Thursday, March 30, 2006

i've been thinking about my life these last few weeks
and how different it is now.
i'm not sure compared to what.
it just feels lovely and more complete,
and i feel more content.
every night of the week finds me out of my apartment,
which i used to think would overwhelm me,
and i'd burn out.
but its so good.
every night out is apart of me.
not just a commitment,
but an extension of my life,
that i love.
i'm finally doing music outside of the walls of church.
i'm stepping into myself with my councillor,
and see the fruits of it
every encounter of the day.
i have a ridiculously fantastic community
which isn't always easy
but always beneficial.
i've learned the dependance on coffee,
and i can't remember why it took so long.

i suppose this is the beginning of this expression.

i went into pulp fiction books the other day to try and find a ramona quimby book for a gift
and found a copy of fast food nation.
so i'm reading that.
or rather, i'm about to stop typing to go and read that.
tommorow is friday, and also payday. a very special day.
tomorow night is daves birthday party.
saturday is crystal's cherry blossom picnic birthday party,
and also joel's show at night.

you know how when you clean your bedroom
put on fresh sheets
light a candle...
ya. that feeling. me.

Sunday, March 26, 2006

julie
cannot
cannot
cannot
stop listening to
judee sill
'the lamb ran away with the crown'
you
must
must
must
download it.

Saturday, March 25, 2006

a band website of sorts
www.myspace.com/lofatal
although i don't think the song part is working.
dave?
dave?
i don't think the song part is working! dave!

Thursday, March 23, 2006

totally just got back from the
"oh my god i'm hungry but its almost midnight"
run to 7/11 with my roomate.
hotdogs and s/v chips.
daaaaaamn.

Sunday, March 19, 2006

au revoir weekend.
today was an insanely interesting day.
benjamin's third birthday party began somewhere around ten this morning
and its always exausting to be around excitable children en mass

then probably the most intresting thing of all, around mid afternoon
i helped a poor fugative escape from a tyrannous rule.
loaded up my car, even the bags that were hidden in the bamboo bushes.
and now i have a roomate. more than welcome sweet child of freedom.

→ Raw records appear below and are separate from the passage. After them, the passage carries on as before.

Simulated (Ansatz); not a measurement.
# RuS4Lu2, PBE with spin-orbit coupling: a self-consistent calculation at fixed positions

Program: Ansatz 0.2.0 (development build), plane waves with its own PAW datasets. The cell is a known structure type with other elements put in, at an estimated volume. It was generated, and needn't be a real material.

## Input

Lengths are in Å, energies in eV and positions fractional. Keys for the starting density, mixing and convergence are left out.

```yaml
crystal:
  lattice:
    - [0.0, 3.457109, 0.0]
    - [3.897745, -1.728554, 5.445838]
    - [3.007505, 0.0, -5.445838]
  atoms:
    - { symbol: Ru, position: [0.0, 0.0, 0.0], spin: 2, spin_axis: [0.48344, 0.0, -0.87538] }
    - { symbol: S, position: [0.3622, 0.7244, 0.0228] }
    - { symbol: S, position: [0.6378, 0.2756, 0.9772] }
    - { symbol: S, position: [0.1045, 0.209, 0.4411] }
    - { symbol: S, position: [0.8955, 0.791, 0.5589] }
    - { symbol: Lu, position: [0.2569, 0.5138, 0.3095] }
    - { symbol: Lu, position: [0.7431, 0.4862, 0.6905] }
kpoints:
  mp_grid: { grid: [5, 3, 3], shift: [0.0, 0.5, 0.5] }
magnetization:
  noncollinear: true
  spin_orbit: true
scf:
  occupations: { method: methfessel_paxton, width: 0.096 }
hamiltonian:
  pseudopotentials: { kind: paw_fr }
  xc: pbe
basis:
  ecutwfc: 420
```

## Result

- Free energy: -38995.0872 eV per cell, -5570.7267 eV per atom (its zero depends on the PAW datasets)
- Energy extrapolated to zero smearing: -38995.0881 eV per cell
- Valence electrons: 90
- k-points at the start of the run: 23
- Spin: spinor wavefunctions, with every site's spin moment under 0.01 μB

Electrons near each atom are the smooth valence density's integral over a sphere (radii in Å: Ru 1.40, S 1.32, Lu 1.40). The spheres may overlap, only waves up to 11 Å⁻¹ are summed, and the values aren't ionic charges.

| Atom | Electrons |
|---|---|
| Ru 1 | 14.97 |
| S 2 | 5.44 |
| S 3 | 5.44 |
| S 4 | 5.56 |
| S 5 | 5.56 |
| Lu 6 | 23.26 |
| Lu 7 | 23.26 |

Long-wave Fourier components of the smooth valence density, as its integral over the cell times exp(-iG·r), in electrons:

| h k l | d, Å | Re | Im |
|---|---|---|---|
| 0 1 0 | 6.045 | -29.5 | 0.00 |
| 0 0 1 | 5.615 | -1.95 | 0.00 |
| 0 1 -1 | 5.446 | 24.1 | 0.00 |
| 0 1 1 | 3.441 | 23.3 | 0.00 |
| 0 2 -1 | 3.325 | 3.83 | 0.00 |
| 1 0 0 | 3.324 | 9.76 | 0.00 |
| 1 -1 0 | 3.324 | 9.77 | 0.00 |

and i just got back from band practice
which went really well
except my poor voice of improper use
you will learn you will learn.

et maintanant
angel. pauvre conner. pauvre wes.
c'est trop triste.

Saturday, March 18, 2006

i'm half dressed, sitting in bed
thinking about my new shirt that i get to wear to mosaic later
but for now i'm typing,
and playing around on IMDb
i love that website
this day began with the toons for lunch
and then shopping with lisa along main
ees our hood ees our hood
i have to be at mosaic in 1/2 hour.

last night we had a birthday party incredibly belated
quite small, quite lovely
great thai, great beer

thusday night my long lost friend courtney came over
and made me dinner
fantastic chorizo, handmade by this crazy man, so the story goes, was the focus
of the savoriest pizza i've ever had
we found a delicious red wine
and a ghetto grocery store dessert.
perfect.

today i am wearing my lucky underwear.
i wonder what will happen.

Monday, March 13, 2006

it all worked itself out
and then some
friday night i stayed on stephen and lisa's couch
which was great and nice and family-ish
left the house about noon when
kelly came out
and we drove around the us of a for a few hours
went to mosaic
still not having keys for my place yet
ARRG
out for foundation
got new keys
borrowed lost season one from jesse
then had a great sunday
it was a lovely weekend.
lovejulie

Friday, March 10, 2006

my spirit is weighed down with heavy
smelly shit.
all day i've been looking forward
to going home after work
taking a bath
and a nap
then leisurely making my way over to the space for a show
but as i was getting ready to head home
my keys are nowhere to be found
the keys for my car
the keys for my house
the keys for my peace and heart
i ended up walking all over creation
reatracing every step i'd made today
to
no
fucking
avail.
finally around six i left my work
got on a bus.almost the wrong bus.changed buses.missed my stop.walked walked.
got to the space to use the phone
turns out landlord is a scatterbrained ass who can't get me in to my place/a new set of keys until tommorow/late afternoon.
and my sister is graciously driving out from chilliwack to offer me a new car key.

but tonight.
i am all empty.
drained of all control for emotion
of all enegery (which could be topped off if i go eat something)
seemingly of all will to hope, which is mostly not true.

jesus help me i can't.

Saturday, March 04, 2006

and a good, slightly inebrieated conversation about indigo girls
this past week
has me
immersed
immersed
'what makes me think i can start clean slated
the hardest to learn was the least complicated'
'well you set up your place in my thoughts
moved in, and made my thinking crowded
now we're in the back with the barking dogs'
i don't think i've ever said it before
but yesterday was the best birthday
great breakfast
great party
great morning after cake..cakes!
two of my friends made birthday cakes

i'm lying here in my bed
already two in the afternoon
thinking how i have soundcheck at 4
and i'm so happy
mostly about yesterday
but in general, with life, and yesterday being only a small reflection
of healing, of growth, of a steadfastness that is slowly forming its foundation
of community that is slowly being allowed to establish its roots
in my life
in my life
i've been scattered like the leaves
i've been running just to find some peace

Thursday, March 02, 2006

holy crap i've been on the computer for over two hours
but all good
talking with my long lost ottawa girl
and her male and two girls
and a life i have not been familiar with in much too long
so lovely.

and i forsee myself not falling asleep terribly fast..
tommorow is my favorite day of all days.
and i'm going out for breakfast with my favorite people
then going to work at my favorite time. late.
and the rest of the day will, with all hope,
fall beautifully into place.
i love tommorow.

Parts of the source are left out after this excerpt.